In Search of McDonald’s~

In The Art of Travel Fall 2017, 7. Travel 2.0, Shanghai by Yuka Niwa3 Comments

After spending an entire morning and afternoon indoors due to heavy rain, my friend and I decided to go out for a walk in search of McDonald’s. It was around 8pm when we left and being used to McDonald’s being literally everywhere, we thought that it would be an easy task. However, even though McDonald’s in China has a “delivery in under 30 minutes guaranteed”, when we called to have our “Filet-O-Fish” delivered we were apologetically denied due to the apartment being outside of the delivery areas and that was not enough to convince us that there was no McDonald’s relatively close by. In fact, that is what motivated us as we set out in the direction of the nearest international supermarket because that was the only place we were familiar walking to hoping that there would in fact be a McDonald’s in that relative area.

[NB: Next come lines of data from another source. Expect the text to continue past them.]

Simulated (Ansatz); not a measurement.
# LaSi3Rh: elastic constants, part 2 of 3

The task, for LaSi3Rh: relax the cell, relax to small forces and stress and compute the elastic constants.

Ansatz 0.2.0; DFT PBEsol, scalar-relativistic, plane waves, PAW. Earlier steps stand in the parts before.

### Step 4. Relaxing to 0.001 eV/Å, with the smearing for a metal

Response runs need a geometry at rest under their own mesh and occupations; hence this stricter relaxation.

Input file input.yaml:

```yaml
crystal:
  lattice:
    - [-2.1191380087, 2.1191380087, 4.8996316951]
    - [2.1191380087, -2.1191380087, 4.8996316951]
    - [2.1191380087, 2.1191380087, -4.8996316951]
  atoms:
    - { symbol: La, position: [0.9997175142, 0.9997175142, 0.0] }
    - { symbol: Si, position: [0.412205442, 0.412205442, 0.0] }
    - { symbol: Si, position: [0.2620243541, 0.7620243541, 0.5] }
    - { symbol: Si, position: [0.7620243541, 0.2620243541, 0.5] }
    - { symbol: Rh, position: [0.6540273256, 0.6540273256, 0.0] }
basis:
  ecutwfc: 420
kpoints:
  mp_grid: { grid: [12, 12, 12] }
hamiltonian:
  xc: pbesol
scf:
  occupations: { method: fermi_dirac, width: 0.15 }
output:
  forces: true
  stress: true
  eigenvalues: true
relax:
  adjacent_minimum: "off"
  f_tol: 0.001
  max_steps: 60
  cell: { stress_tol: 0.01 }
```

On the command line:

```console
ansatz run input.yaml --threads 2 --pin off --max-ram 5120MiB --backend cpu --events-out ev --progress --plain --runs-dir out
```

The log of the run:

We arrived at the supermarket hoping to buy water as we continued on our search, however, it was already closed. I could see the white, green, and blue led sign of ‘Family Mart’ up ahead and instead of making the smart decision of turning back and going home, I convinced my friend that we could grab a quick snack and that there had to be a McDonald’s further down the road. After all, he had pointed out that “there are 516 McDonald stores in Beijing”. When the cashier asked if I wanted to ‘wechat pay’, ‘alipay’, or ‘use cash’ I realized that I had forgotten to bring my phone with me, while my friend left his phone because he thought that I had brought mine. I frantically searched my pockets looking for cash and as relieved when I found 80 kuai. Since we had already made it this far, for the first time since I became absolutely dependent on my iPhone and subsequently google maps, I asked the cashier for directions for the closest McDonald’s. She told me that she wasn’t allowed to check her phone during working hours, however she knew that there was a KFC close by on ‘so-and-so road’ and to ‘ just turn left here and keep walking straight”. After walking for another 20 minutes down a road lined only with trees and dead-silent villas, the only other living creature on that road besides my friend and I was an old man on an evening stroll. I felt sorry as I frantically ran up to him asking for directions, to which  he responded by turning 180 degrees around and walking in the opposite way.

Thankfully, we were able to catch a cab a couple minutes later who searched on his phone for the nearest McDonalds which was in fact in the opposite direction. However, by the time we got there we were 16 kuai down from our mere 80 kuai and the McDonalds had just closed. Again, we had to ask the staff for directions and were relieved to hear that the KFC the cashier had told us about at Family Mart was just across the street. With our 64 kuai, we managed to share a combo meal and have enough money for a cab home (with 1 kuai to spare).

This experience made me realize how dependent I am on my phone and the GPS within it. It was interesting having to ask for directions, which in my mind is something I used to see my parents doing not myself. Also, asking directions was something I was initially hesitant to do and not used to doing, in addition to requiring courage. Although I myself rely on my phone so much, it was surprising to discover that no one seemed to know where anything is nowadays without their phones. I guess it will be a new goal for me to learn to navigate myself better without Google Maps whether it is in Shanghai or anyplace else.


  1. Hi Yuka Niwa, I had similar experiences in the past Summer in Beijing. Since its an extra large city, anywhere we wanted to go took us more than 30 mins and 50 kuai. I cannot imagine trying to figure out the exact place with no navigation apps. I just dont remember how I manage to go to places with no phone back when I was much younger. And also, people nowadays never know their place as well. I tried asking people for directions but turned out everyone seems to be an outsider of the city. I hope with your goal of learning to navigate yourself better you can eventually call yourself a Shanghainese, just like how they call themselves New Yorkers.

  2. Hi Yuka Niwa! I completely understand the fear of having your phone dead in China, as I’m in Shanghai as well. Once it’s dead you don’t have alipay, wechat, any sense of direction, or basically any sense of purpose. Apps have become such an essential part of daily life here that’s it’s difficult to imagine a day without them. I feel the same way where I feel like I should be learning my way around Shanghai without my phone, however, I do not know if that is actually going to happen! At least there is a McDonald’s close by our dorms!

  3. Hi Yuka Niwa,
    this frenzy of trying to find a Mcdonalds is almost unfortunately a universal experience. Becoming dependent on an object isn’t always the funnest feeling, too, as you describe. Once this semester actually, I had a parallel experience, in which it was about 6 AM and my friend and I ventured out into a rainstorm to get Mcdonalds. I’m still not sure if it was worth it… Anyways, I think being able to navigate without devices is a lofty goal, but a good one! I believe in you!